Defending Trump’s Wiretap Tweets Is More Ridiculous Now, Not Less
Back in March, approximately 800 years ago, Donald Trump tweeted that President Obama had tapped his phones at Trump Tower, “just before the victory.” That set everyone arguing for months, with the White House pointing out Trump’s use of quotation marks in one of the tweets, and the Department of Justice eventually admitting they had no idea what he was talking about.

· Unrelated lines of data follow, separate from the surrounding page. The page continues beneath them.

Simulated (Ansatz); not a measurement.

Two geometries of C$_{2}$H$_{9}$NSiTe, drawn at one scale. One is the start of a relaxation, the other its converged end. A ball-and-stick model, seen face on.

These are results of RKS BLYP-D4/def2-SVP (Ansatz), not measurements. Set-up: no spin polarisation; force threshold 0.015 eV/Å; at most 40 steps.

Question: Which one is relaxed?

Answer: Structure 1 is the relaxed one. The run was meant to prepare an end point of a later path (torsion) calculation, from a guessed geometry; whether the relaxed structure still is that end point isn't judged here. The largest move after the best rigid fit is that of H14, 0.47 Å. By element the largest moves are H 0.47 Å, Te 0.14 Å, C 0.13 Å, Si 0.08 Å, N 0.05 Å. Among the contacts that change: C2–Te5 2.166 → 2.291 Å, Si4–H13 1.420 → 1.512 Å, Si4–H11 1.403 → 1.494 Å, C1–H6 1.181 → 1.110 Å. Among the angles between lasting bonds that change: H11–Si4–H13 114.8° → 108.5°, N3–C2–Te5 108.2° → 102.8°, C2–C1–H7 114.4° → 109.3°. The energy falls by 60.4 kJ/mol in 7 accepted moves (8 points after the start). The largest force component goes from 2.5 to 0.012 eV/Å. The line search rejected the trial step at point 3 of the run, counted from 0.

Then, yesterday, news broke that one-time Trump Campaign Manager/Guy Trump Knows Who Was With the Campaign for a “Very Short Period of Time” Paul Manafort had actually had his phones tapped by the FBI, and Trump defenders—including Clearly Impartial Truth-Teller Julian Assange—celebrated that something their leader said actually resembled reality. That is, if you squinted really hard and did your best not to think of all the ways it was complete nonsense.
For instance, the way that Manafort’s wiretaps began in 2014, as a result of his work as a foreign agent for a political party in Ukraine, which he’s literally registered as fact. Manafort was then wiretapped again at some point in late 2016, after information picked up in his previously monitored conversations caused concern about his involvement Russia and the election. I should note, here, that FISA warrants for this kind of surveillance are only granted if those making the surveillance request can demonstrate to the court that they have a firm reason to believe it’s necessary. So, the fact that the election-related one was granted is not really great news for Trump/Manafort fans.
Then, there’s the obviousness that this is not what Trump was talking about—for reasons beyond the simple fact that he hasn’t been endlessly tweeting about how right he was—even if his supporters feel vindicated that the vague idea of surveillance against the campaign was fulfilled. The line of defense from the White House was consistently that Trump didn’t actually mean a literal wiretap, because of those pesky quotation marks (which, again, he only used one of the times he mentioned the make-believe phone tap). His surrogates were out on TV insisting that microwaves are spy devices. PolitiFact has a rundown of the evolving defense. If he had really been talking about a wiretap of Manafort, there’s no universe in which he would’ve permitted any of the backpedaling that took place.
But the truly amazing thing about those who feel vindicated by this news is that, whether this is the wiretap Trump was talking about or not, the attack he launched on President Obama was the part everyone took real issue with. This Manafort news does nothing to mitigate that, no matter how it’s interpreted. Trump still bluntly accused Obama of Watergate-esque political espionage and called him a “bad (or sick) guy!”
In fact, if the premise is that the Manafort phone tap was the meaning of Trump’s tweets, then that’s just confirmation that the part attacking President Obama, who apparently has no real relation to the surveillance of Manafort, is unfounded nonsense. If Trump supporters want to remove any possibility that he was actually right about Obama doing something wrong—and, with it, the possibility that he didn’t knowingly launch a completely unwarranted smear against his predecessor—that’s … certainly a unique strategy. I’m sure it’s one of those extra dimensions of chess I keep hearing about that we’re just not familiar with yet.